My son is five years old now, a healthy and inquisitive little boy who loves football and Lego.
Just over five years ago, when the Syrian civil war hit an all-time low, I wrote the following in my notebook, which now sounds all too familiar again.
“Syria Baby”
When I was pregnant with you, millions of Syrian refugees went in little plastic boats over the Mediterranean Sea to seek shelter or walked over mountains, streets, and fields to reach peace.
I could not read about or listen to it anymore; it was too heartbreaking.
The week I went into labor, a woman gave birth in a makeshift tent camp in the parking area at Vienna Central Station. With her nine-month-old baby in her womb, she trekked there all the way from Syria.
As you started lifting your head for the first time, a little toddler covered in dust and blood was pulled from the gravel in Aleppo after a fighter jet dropped a bomb.
And when you smiled for the first time, I forgot all the misery.
Then, with your first spoon of sweet potato puree, children’s bodies washed up on the shores of Kos; even the Greek soldier carrying the lifeless body was crying.
And when you took your first bounces in the baby jumper, I could hear the UK’s then-Prime Minister, Theresa May’s assurances of controlling the migrant influx.
Migrants, refugees, criminals, them lot, all mingled together in the closed minds of the scared. It is always Us and Them.
Them with the different religion or the dictator regime or the warm climate we like to go to when we want to relax but want nothing to do with otherwise.
I don’t understand that. I don’t understand how you can feed your child organic sweet potato puree and listen to this and think “Them Lot” should go back to where they came from. There is nothing left to go back to.
So I turn off the news and I lift you up and press you against my heart and pray that you will never ask me why some children get washed up on the shore whilst others are eating sweet potato puree.
Because I don’t know.
I read this now, and I wonder what to make of it all. The headlines and coverage of the current evacuation efforts at Kabul airport and the pictures of desperate Afghan families queuing there, handing their babies over barbwires to American and British troops feels just the same, just as gut-wrenching.
Nothing has changed, apart from the dot on the map.
Yesterday, the headline featured in the news was that of a woman who went into labor on board a military aircraft flight from Kabul to Ramstein, Germany. The pilot had to descend the plane drastically to allow for the air pressure to be lowered and save the baby, who was delivered upon arrival in the plane’s cargo hold.
It reminded me of the woman in Vienna Central Station. Her baby will be five years old now too, just like mine—not a baby anymore. And the woman’s baby born on the plane will be five years old too, sooner than we think. And will we then be in the same situation only a little bit farther east, or south, or west?
It all feels so futile, and as I read on, I feel resignation rise up in me. Is this kind of suffering simply part of human existence and something to be accepted? What does this mean for those who live in seeming safety and security?

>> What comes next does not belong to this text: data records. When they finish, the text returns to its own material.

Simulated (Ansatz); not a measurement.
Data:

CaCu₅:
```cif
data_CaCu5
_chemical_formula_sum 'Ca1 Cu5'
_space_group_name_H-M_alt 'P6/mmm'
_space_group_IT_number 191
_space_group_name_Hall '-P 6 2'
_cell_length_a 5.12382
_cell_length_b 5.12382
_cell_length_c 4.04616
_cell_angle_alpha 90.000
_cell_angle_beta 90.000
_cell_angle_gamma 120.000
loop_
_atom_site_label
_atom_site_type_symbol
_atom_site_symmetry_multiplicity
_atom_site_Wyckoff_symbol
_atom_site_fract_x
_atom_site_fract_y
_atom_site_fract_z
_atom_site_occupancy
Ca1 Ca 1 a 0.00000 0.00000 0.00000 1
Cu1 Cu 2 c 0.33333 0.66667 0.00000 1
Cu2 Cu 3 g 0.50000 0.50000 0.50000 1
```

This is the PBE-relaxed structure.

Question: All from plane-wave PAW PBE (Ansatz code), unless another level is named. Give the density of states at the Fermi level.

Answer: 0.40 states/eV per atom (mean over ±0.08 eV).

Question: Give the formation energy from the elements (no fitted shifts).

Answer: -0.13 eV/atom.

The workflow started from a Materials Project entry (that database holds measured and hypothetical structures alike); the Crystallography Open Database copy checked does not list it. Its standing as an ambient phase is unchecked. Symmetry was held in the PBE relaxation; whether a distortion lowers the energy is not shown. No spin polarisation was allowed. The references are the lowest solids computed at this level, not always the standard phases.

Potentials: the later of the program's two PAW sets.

How do we best live our lives—these privileged lives we’ve been given—whilst not losing our empathy?
I think the way forward is to live in gratitude, to see the joy and generosity of others, and to share not just a little of the wealth we have but to also share our own joy and happiness. And to raise our children in a way that they are aware of their privilege and their luck (because luck is the only thing that separates us from the woman in Vienna Central Station and the many women and men left behind everywhere).
Andre Gide writes:
“Know that joy is rarer, more difficult and more beautiful than sadness. Once you make this all-important discovery, you must embrace joy as a moral obligation.”
Amongst all the chaos and despair, there were also uncountable acts of kindness and generosity. The airline pilot who lowered the plane, the young soldier who prevented another baby from falling onto the barbwire, and all the other people who lifted the little one over their heads. Those who handed out water, the families who donated clothes hundreds of miles away, the heartfelt speeches made by politicians all over the world finding the right words for the thoughts of so many of us.
Embracing joy as a moral obligation sounds like a good way forward to me. By embracing the joy we have inside us, not in apathy or ignorance but alongside the obligation to remain informed and not to look away, we will be able to hold both. It will be an exercise in finding balance that shall become the challenge.
I say, challenge accepted.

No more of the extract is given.